GPU as a Service
Be faster, more intuitive and more efficient, accessing GPU power in a way that fits your business needs.
Dedicated GPU Resources. No Compromise.
GPUs are exceptional for their ability to execute multiple tasks simultaneously, allowing them to handle the computational demands of a high-volume data processing and analysis tasks. This offering leverages NVIDIA’s Multi-Instance GPU (MIG) technology, a hardware-level capable of securely dividing a physical NVIDIA H200 GPU into up to seven independent, isolated instances. Unlike software-based virtualisation, each MIG instance has its own dedicated compute cores, high-bandwidth memory, and cache. This guarantees Quality of Service (QoS), ensuring that a client’s workload performance is predictable and unaffected by other tenants on the same physical hardware.
The entire environment is orchestrated by the NVIDIA AI Enterprise software suite, which provides the essential components for a seamless user experience.
On Demand
On-Demand is the most flexible model for accessing H200 GPU power. Clients pay only for the exact amount of compute time they use, billed by hour, with no upfront costs or long-term contracts.
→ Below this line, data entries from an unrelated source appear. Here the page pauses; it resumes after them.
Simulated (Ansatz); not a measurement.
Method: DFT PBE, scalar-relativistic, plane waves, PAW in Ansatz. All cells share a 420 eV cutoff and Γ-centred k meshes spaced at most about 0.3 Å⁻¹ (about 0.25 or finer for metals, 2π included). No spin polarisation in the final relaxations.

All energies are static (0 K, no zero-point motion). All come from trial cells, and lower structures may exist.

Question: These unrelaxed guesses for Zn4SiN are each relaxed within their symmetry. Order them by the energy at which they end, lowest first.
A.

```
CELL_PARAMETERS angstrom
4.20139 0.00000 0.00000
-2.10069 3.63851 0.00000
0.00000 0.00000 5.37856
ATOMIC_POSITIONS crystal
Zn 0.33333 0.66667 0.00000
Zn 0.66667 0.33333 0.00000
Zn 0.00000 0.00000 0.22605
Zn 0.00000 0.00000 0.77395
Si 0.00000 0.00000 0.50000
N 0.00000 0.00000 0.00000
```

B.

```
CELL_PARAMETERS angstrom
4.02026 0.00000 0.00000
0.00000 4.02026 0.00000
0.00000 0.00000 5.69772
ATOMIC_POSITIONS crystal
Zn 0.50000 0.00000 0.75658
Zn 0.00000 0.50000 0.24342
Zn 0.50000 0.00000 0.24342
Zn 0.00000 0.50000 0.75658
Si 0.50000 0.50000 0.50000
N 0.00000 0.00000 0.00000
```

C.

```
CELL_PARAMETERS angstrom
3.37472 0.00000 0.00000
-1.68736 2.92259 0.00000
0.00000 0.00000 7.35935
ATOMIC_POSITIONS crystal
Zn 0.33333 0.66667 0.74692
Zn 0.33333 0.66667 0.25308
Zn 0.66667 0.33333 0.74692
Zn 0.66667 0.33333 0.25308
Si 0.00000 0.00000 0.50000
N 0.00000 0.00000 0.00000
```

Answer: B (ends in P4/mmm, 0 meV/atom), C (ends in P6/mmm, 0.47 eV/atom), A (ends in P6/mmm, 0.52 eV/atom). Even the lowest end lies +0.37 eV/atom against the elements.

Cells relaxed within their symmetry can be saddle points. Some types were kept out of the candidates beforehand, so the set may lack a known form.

This plan is best suited for:
- New Customers who want to try the platform without committing to a long-term plan.
- Businesses with unpredictable workloads who need a plan that can adapt to their company’s demands.
- Developers and researchers who are running short-term tests and prototyping new models.
Reserved
The Reserved model is a strategic commitment involving committing to a specific amount of H200 GPU capacity for 1 to 5-year terms, they receive a substantial discount on the hourly rate. This provides a guarantee that the capacity they have paid for will always be available for their workloads.
This plan is best suited for:
- Businesses with stable production workloads that require applications to run around the clock.
- Budget-conscious organizations that want highly predictable and manageable costs.
- Companies with mission-critical applications and AI services that can’t be without computer power.
Spot
Take advantage of our unused GPU capacity. The most critical aspect of Spot instances is that they can be interrupted or “pre-empted” with very short notice. If we need that capacity to serve an On-Demand or Reserved customer, the Spot instance will be terminated. It is the most cost-effective way to access powerful H200 GPU resources.
This plan is best suited for:
- Highly cost-sensitive projects, such as start-ups or academic research, need to process massive amounts of data on a tight budget.
- Fault-tolerant tasks that can be paused and resumed (i.e. video rendering or scientific simulations)